Qualified Production Activities Income (QPAI)
What it is:
Qualified production activities income (QPAI) is certain income related to manufacturing that qualifies to be taxed at a lower rate.
How it works/Example:
For example, let's assume that Company XYZ generated $10,000,000 in widget sales last year. It has a factory in Nebraska. The cost of producing the widgets in Nebraska was $7,000,000, meaning that it made a profit of $3,000,000.
Normally, Company XYZ would be subject to, say, a 35% tax on the $3,000,000 profit. But because Company XYZ produced the widgets in the United States, Company XYZ has qualified production activities income and can exclude 9% of the $3,000,000 profit from taxation. Thus, Company XYZ is taxed on $2,730,000 rather than the full $3,000,000. This saves Company XYZ $94,500.
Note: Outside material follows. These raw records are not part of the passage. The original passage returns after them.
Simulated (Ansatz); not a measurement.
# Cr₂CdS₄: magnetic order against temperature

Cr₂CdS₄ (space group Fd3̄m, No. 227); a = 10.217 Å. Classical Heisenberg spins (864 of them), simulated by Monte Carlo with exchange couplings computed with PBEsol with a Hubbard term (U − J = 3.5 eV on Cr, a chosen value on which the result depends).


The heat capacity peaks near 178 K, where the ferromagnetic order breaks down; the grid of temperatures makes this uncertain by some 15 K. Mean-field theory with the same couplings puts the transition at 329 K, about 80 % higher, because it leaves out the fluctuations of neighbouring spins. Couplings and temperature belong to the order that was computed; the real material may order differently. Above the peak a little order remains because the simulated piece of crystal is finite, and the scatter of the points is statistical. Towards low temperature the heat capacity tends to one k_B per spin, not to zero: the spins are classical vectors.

Individuals, corporations, cooperatives, estates, and trusts use IRS Form 8903 to figure their allowable qualified production activities income. The activity must be attributable to a trade or business.
Why it Matters:
The tax-deductibility of qualified production activities income is intended to encourage manufacturers to produce goods in the United States. The deduction came into existence as part of the American Job Creations Act in 2004. The deduction is limited to 50% of the W-2 wages paid by the taxpayer during the calendar year that ends with (or within) the taxpayer's taxable year.
The deduction exists at the federal level, but it can also exist at the state level (depending on the state). If a company does not have qualified production activities income, it generally does not qualify for a domestic production activities tax deduction from the IRS. Restaurants or any kind of food and beverages prepared at a retail establishment generally do not qualify.